Tuesday 31 July 2007


While in Amsterdam recently, we visited the Van Gogh Museum and took the obligatory look at one of the several Sunflower paintings made by Vincent in 1888.

It's famous, of course --- iconic no less.

And yet, as often happens when one really thinks about those paintings that have become behemoths of art history, the Sunflowers is a puzzle: brilliant shades of gold, bronze and copper, of course; but the flowers themselves - so amazing when seen in their full glory in the natural world - are here depicted as being overblown and running to seed.

If I was to choose between this celebrated picture of what is, basically, a vase of flowers that are either dead or dying and Vince's slightly less famous (but, to my mind, infinitely more beautiful) painting of Irises, with its blooms tumbling across the canvas in a vibrant and exquisite sense of Life...

...then I think I know which floral arrangement would pass reasonable muster with Interflora and which would pretty quickly find its way onto the compost heap!


Katie said...

you are right of course.

but when I see the half dead sunflowers it brings to mind conversations about life and death. it is no longer a vase filled with flowers but a statement about his state of mind... about his view of the world. and in the painting we are treated to a small window of what he felt and saw.

but I have to agree the irises are much more lovely.

Brian Sibley said...

Thanks, Katie, that is a very perceptive observation - I like it... AND I like VVG's sunflowers rather more as a result!

Anonymous said...

Vincent painted the sunflower after his illness, after Gaugin left the house of Vincent.... One or two years after this famous episode (Vincent ear...) Gaugin liked this paintings of sunflowers, and Vincent, in a letter, talking about this change of mind of Gaugin, said to his brother Theo than the Sunflowers may create a triptych with a painting of a Bercuse (a french dame wich he painted many times too).

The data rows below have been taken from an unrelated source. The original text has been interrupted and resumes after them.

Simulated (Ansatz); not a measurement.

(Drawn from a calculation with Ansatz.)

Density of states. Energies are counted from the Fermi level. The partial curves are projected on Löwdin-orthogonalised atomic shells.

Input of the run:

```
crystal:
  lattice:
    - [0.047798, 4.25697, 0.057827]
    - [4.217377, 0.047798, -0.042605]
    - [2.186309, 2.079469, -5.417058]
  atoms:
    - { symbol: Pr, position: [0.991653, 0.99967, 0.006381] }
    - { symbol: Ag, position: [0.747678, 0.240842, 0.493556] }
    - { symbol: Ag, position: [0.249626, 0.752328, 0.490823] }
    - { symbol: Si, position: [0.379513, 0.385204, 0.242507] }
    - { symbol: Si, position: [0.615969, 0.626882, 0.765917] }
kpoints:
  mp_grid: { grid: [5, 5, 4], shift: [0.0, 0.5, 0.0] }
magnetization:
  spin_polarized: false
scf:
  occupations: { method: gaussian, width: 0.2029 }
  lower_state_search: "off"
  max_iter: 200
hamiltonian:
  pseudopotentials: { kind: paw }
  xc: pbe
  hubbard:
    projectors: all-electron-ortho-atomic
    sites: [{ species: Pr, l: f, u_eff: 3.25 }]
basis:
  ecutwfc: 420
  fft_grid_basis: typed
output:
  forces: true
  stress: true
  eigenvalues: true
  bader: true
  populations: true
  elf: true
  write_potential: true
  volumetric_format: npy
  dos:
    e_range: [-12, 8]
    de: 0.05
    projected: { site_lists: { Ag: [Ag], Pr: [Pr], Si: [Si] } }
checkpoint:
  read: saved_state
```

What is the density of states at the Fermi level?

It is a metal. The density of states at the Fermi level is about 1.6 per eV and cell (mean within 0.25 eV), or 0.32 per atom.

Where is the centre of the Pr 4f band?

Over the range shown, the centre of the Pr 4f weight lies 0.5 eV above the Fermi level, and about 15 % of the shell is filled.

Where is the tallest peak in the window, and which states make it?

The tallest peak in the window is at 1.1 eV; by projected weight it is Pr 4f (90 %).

Katie is right, all the paintings of van Gogh are a conversation, his feeelings, his projects, his faith...and I think not all the painters are looking for this kind of self-expression

Sorry, I read "Letters to Theo" when I was... pfff,...very young... and I was impressed, not only with the paintings but with his literature, the letters are beautifoul..

(And sorry for my english...)

Eudora (from Spain)

Brian Sibley said...

EUDORA - Thank you... And no apologies neccessary: your English is fine! My Spanish is non-existent!